Ten years ago, 100 people including 30 from Massachusetts were killed in a nightclub fire in Rhode Island.
Now through strict statewide regulations local bar owners and fire departments are trying to make sure a tragedy of that magnitude does not happen again.
"There's a lot of things that you take for granted sometimes, you know what I mean," said Brian Faille, general manager at Maximum Capacity in Chicopee.
The safety of himself and his patrons is not something Faille will ever take for granted again, after the deadly fire at The Station Nightclub in Rhode Island changed safety regulations forever.
Like others in the industry, he has seen firsthand the changes that have been made to bars here and across the state.
"We check updates on fire sprinklers, fire extinguishers, we make sure all exits are free and cleared of debris," he said.
Today, bars like Maximum Capacity have to go through training, assign a crowd control manager, post the club's occupancy in plain view and have clearly lit exit signs.
"This keeps everything in light every day for us," Faille said.

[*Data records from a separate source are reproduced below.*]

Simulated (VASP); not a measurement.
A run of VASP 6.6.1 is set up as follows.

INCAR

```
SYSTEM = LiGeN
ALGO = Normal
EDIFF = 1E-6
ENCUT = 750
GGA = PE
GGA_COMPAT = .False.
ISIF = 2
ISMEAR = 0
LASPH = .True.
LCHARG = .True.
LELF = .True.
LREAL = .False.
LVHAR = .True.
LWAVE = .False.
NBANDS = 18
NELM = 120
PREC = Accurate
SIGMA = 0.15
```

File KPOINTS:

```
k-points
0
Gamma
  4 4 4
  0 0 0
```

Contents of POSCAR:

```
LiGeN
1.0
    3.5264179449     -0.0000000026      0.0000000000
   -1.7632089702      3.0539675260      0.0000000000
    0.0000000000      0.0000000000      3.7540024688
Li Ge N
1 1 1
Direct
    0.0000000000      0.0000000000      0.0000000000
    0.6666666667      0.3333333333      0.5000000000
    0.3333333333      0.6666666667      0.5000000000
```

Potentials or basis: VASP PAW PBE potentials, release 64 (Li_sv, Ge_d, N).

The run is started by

That wasn't the case 10 years ago.
The Rhode Island club had a wood frame, flammable curtains and flammable foam insulation in the ceiling and when the band's pyrotechnics display went wrong, the place lit up in a matter of minutes.
Today, fire officials like those in Chicopee do annual and spot inspections on local bars to make sure they're following the law.
"We certainly don't want to see a tragedy like that ever again," said Capt. Mark Galarneau, fire prevention officer with the Chicopee Fire Department.
Each year, the regulations get a little stricter.
"There's a $10,000 fine and it escalates from there on occurrences to loss of your license in the state of Massachusetts," Galarneau said.
Faille admits that the regulations now mean more work, but he says it's well worth the effort to prevent a tragedy like that from ever happening again.
"If they're informed and they're aware of that sort of thing then it makes it safer for everyone," he said.
Bar owners also told CBS 3 that any tablecloths or curtains they buy must also be flame resistant, and the fire department does random checks on those as well.